A few years ago, I started making a conscious effort to reduce my plastic waste. Making changes was much easier than I expected, and I’ve enjoyed every minute of my sustainable journey. The only struggle along the way, apart from finding plastic free crisps (finally available), was one specific question, that kept being asked over and over again.
‘Why do you bother? It doesn’t matter what you do, a few people can’t make a difference. It’s up to governments and corporations to change, it’s not down to the individual’.
I strongly disagree.
In the last four years, there has been a drastic change in perception when it comes to plastic and the environment overall, and it started small. Tote bags over plastic bags. Money off for bringing your own takeaway cup. Small behaviours passed between friends, questions asked in shops, packaging refused. And now, change is happening. Everything from bans on single-use plastics such a straws, bags and cotton buds, to large scale corporations overhauling their production practices in response to increasingly green consumer demands.
And it’s not just plastic. We’re more aware than ever of the impact of our habits on the environment, and there are more ethical and sustainable options available to us than there has ever been. We are in the midst of a climate crisis, but I genuinely believe we are finally starting to see change because we are finally starting to demand it. We’re starting to champion sustainable behaviours, at home, as consumers, and at work.
But sometimes change is slow. Sometimes it’s really frustrating. Sometimes we wish we could do more.
This is why I was really excited when Uniform asked me to be a Sustainability Champion, a role that involves engaging with the Uniform team to build a sustainable culture, identifying sustainable initiatives and overall encourage more sustainable behaviours.
We want to make sure Uniform has a positive impact on the world, and as the Sustainability Champion, I get an opportunity to influence how we work as a team to reduce our environmental impact in areas such as energy, waste, food and packaging.

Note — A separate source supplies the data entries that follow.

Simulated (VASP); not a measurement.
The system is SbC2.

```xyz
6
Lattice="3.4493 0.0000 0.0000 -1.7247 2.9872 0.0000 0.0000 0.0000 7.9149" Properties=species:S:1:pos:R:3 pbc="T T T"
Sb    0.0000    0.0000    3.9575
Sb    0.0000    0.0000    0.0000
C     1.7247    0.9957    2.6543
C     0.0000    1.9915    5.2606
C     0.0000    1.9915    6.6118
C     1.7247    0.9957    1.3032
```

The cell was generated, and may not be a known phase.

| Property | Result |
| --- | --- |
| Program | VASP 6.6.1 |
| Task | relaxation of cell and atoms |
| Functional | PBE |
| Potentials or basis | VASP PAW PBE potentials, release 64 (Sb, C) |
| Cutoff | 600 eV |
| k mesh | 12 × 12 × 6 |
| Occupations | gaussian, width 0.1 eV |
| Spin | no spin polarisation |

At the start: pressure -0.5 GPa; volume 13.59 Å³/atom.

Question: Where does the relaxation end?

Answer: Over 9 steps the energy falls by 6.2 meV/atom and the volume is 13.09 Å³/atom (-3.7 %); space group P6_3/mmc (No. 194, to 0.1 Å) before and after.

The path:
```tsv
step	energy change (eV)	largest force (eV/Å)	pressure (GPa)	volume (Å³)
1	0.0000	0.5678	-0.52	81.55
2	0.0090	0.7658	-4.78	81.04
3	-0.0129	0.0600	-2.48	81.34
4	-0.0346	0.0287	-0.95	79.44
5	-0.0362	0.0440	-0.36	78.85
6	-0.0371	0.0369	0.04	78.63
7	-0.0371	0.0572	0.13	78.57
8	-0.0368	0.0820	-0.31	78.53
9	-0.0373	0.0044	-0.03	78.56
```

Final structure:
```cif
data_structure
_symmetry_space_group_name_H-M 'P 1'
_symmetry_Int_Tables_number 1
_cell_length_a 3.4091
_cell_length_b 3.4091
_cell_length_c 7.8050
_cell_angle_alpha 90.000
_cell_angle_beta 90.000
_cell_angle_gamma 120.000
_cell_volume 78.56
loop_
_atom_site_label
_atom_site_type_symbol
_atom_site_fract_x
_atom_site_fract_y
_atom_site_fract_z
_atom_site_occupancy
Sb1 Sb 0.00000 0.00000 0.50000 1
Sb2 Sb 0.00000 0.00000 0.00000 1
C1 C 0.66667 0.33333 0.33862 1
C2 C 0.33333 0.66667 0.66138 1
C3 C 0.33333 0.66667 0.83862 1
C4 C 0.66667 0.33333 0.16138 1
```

We’re committed to being climate positive by 2020 and we’re constantly looking at how we can take action and make positive changes.
So what changes are we making? For us, it’s not about perfection, it’s about action, so we’ve identified long term goals alongside quick wins, which will all help move us towards our goal of being climate positive.
This means monitoring our energy consumption and identifying how we can decrease and optimise. It means not only using renewable energy (which we are!) but investigating how we can generate energy through solar power.
It’s decreasing our water consumption through new taps (and behaviours!), optimising the building, improving, and cutting down, on our travel, and taking responsibility for our waste. We’re building a new recycling centre in our kitchen with an aim to send no waste to landfill.
From glass milk bottles (which are hauled up 3 floors!), recycled and sustainable stationery and low waste fruit deliveries, to eco-accommodation and deliveries - we’re implementing stricter checks for all of our suppliers to make sure they meet our criteria and share our values.
And this is only the beginning. We’ve got ambitious plans, and goals that will be benchmarked, measured and reported on.